SBC Head: Okay to Believe One Way or Other on Charismatic Practices

Southern Baptist head Frank Page isn't certain that the convention's stance on speaking in tongues should be put in writing in their confession of faith.

While the Rev. Dwight McKissic – who raised debate over speaking in tongues, or private prayer language – had praised Southern Baptists for making a clear decision on charismatic practices with Southwestern Baptist Theological Seminary banning such practices, Page believes it is okay to have varying views.

"I guess I would have to say honestly that I'm not certain if it ought to be in the Baptist faith message," says Page, according to Agape Press, "because I don't know, really, where other Southern Baptists fall. I think I know."

McKissic, who spoke of experiencing private prayer language during a sermon at Southwestern Baptist Theological Seminary, had requested Southern Baptist leaders adopt a formal position on spiritual gifts. His sermon had sparked controversy with some leaders who oppose speaking in tongues and the debate soon led to an official ban against any charismatic practice at the seminary.

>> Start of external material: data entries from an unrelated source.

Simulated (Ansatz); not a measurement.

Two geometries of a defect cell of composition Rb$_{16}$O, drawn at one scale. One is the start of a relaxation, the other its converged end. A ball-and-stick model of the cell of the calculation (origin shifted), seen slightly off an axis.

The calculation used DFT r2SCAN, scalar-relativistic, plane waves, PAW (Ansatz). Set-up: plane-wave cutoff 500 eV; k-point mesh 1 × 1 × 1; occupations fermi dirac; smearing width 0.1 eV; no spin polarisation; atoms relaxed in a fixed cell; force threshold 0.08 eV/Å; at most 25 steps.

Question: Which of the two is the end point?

In response, McKissic saw the ban as a positive step toward clarifying the denomination's stance on the issue and moving closer to a vote. However, Page does not want to make a formal stance.

"I do believe that there are varying interpretations regarding the issue of private prayer language," says Page. "And because I do believe there are varying interpretations, I believe it is okay to believe one way or the other."

SBTS President Paige Patterson defends the seminary's ban against private prayer language.

"We believe Baptists ought to be Baptists and charismatic folks ought to be charismatic," says Patterson, as reported by Agape Press. "We simply felt that at this point it was necessary to indicate the trajectory of our school."

Other leaders and students had showed their support for McKissic and disagreed with the ban. But for the most part, Page, who does not practice private prayer language, says he believes most Southern Baptists are opposed to it, saying the use of tongues has ceased.

Nevertheless, Page wants to address the issue "very carefully."

"Now, if we put something in the Baptist faith and message, it is a confession of faith that we would say is our primary means of interpreting a passage."